It is very hard to find numbers on what it really costs for metadata, but here is one from a Netflix job posting. $6 per movie for “original, descriptive movie and TV episode synopses.”
Here are links to a Hacking Netflix blog posting (likely to remain a valid URL) and to the Netflix job posting (guaranteed to succumb to link rot as soon as the opening
The only other published numbers I’ve found are similar, $6.20 to $14.67 per jazz CD depending on the detail in 2003 at the Public Library of Cincinnati and Hamilton County. They were given a collection of 6200 jazz records and were estimating what that gift would cost them. See the article How Much Will It Cost? Making Informed Policy Choices Using Cataloging Standards.
The Netflix numbers are probably closer for an ecommerce or search application. Still, the close agreement in the numbers makes it pretty safe to say “less than $10 per document”.
Remember that the metadata must be updated when the document changes. Maybe “$10 per document per year” is a better number. HP was spending about that much to manage the HP-UX spec (man pages) about ten years ago. That covered all activities, not just metadata.

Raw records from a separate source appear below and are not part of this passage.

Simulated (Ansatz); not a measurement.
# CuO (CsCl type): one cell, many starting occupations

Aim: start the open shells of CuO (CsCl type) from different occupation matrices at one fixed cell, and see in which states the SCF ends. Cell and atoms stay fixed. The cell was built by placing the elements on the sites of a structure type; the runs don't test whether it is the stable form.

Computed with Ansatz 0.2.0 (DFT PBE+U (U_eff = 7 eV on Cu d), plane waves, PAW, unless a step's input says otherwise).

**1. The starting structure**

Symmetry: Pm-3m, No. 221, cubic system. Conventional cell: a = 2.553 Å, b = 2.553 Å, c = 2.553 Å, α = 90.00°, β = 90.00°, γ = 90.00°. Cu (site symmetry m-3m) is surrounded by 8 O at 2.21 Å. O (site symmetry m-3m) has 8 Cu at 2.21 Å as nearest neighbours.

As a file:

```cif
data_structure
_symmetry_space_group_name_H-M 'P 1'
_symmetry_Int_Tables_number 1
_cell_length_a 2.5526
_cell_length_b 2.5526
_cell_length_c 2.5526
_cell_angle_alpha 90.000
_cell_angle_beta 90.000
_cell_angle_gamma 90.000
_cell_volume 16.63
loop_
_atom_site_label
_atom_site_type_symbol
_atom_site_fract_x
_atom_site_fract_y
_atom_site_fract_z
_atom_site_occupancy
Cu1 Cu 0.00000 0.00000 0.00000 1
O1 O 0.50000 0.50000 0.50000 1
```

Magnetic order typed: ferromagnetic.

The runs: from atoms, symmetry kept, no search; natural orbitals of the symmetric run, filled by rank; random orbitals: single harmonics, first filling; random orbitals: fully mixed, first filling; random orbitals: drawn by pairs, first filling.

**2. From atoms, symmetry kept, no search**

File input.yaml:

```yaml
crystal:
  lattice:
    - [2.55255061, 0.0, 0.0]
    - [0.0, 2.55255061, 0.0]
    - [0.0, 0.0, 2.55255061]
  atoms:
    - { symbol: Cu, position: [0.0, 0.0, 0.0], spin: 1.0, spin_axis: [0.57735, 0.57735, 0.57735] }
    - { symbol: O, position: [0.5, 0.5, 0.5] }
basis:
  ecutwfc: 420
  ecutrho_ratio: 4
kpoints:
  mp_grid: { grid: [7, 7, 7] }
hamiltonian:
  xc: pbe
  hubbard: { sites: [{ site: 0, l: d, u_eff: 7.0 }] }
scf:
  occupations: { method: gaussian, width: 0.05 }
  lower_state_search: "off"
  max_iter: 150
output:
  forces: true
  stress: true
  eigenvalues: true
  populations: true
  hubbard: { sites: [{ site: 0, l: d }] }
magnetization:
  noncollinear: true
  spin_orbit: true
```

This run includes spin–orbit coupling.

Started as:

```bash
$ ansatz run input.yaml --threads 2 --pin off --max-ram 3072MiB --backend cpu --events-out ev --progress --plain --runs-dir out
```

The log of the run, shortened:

The Netflix job posting is for six openings, each with a six week duration. That sounds like a lot of work, but if I assume each writer does three synopses per hour (seems very fast for finished work), that is still only 4300 movies. Metadata is very, very expensive.
I have a couple of other stories without dollars, but still instructive.
One publishing company needed to digitize their back content and planned to start a division in the Philippines with 3000 employees to get it done. They found a different way.
I was consulting with a telecom company, and the CEO asked for metadata on every page in their intranet. They had 4M documents.